Illustration: Jayachandran / Mint
Illustration: Jayachandran / Mint
Updated: Wed, Apr 29 2009. 11 38 PM IST
New Delhi: As elections 2009 were being announced in March this year, Sonia Gandhi completed 11 years as president of the Congress party—the first to do so. For Gandhi, an Italian by birth, the elections are an acid test. The verdict will be an indicator of how far she has managed to revive the 124-year-old party—which many thought had no chance of coming to power in 2004—and prepare the ground for handing over the baton to the next generation of the Nehru-Gandhi family.

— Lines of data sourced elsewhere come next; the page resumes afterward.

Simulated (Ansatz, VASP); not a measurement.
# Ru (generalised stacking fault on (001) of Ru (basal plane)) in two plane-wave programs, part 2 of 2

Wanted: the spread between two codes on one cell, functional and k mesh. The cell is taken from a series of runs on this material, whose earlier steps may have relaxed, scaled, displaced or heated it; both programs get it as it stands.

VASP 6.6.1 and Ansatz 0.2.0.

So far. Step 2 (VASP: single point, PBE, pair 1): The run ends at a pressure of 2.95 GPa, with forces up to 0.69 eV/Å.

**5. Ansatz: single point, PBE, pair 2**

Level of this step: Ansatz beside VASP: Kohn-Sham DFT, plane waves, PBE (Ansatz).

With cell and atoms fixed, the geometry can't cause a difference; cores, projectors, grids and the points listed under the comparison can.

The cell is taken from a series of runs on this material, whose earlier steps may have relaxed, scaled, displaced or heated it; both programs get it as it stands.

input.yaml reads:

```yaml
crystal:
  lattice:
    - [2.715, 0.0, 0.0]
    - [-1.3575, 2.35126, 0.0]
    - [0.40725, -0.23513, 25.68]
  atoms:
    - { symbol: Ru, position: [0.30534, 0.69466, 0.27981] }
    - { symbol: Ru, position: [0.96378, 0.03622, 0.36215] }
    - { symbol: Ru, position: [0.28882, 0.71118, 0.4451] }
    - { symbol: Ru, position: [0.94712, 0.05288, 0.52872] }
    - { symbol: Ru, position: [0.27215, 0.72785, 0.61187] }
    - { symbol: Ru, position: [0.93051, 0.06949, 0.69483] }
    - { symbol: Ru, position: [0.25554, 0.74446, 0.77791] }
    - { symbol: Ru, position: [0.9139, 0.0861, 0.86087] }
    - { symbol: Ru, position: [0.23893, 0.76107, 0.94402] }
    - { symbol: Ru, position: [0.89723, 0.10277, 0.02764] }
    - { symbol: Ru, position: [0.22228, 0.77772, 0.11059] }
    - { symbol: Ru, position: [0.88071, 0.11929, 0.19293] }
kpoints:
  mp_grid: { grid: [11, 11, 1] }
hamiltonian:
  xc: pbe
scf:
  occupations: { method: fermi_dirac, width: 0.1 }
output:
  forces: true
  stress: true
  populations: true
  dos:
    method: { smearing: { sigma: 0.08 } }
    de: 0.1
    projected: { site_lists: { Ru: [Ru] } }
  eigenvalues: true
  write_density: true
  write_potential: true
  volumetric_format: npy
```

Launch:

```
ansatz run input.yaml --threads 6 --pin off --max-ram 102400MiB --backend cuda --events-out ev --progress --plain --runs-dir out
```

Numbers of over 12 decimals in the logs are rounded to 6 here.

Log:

Illustration: Jayachandran / Mint
This time, the party has gone to the polls with its alliances in disarray. In Uttar Pradesh and Bihar, where the party has seen its presence shrink over the years, it has decided to contest alone. In Andhra Pradesh and Tamil Nadu, some allies have deserted the party and joined rivals. In Madhya Pradesh and Chhattisgarh, the party is slowly losing its grip, and in Maharashtra it is doing a tightrope walk. It has struck a deal in West Bengal with Mamata Banerjee but the Trinamool Congress leader could prove to be unpredictable, especially in the post-poll scenario while dealing with the Left.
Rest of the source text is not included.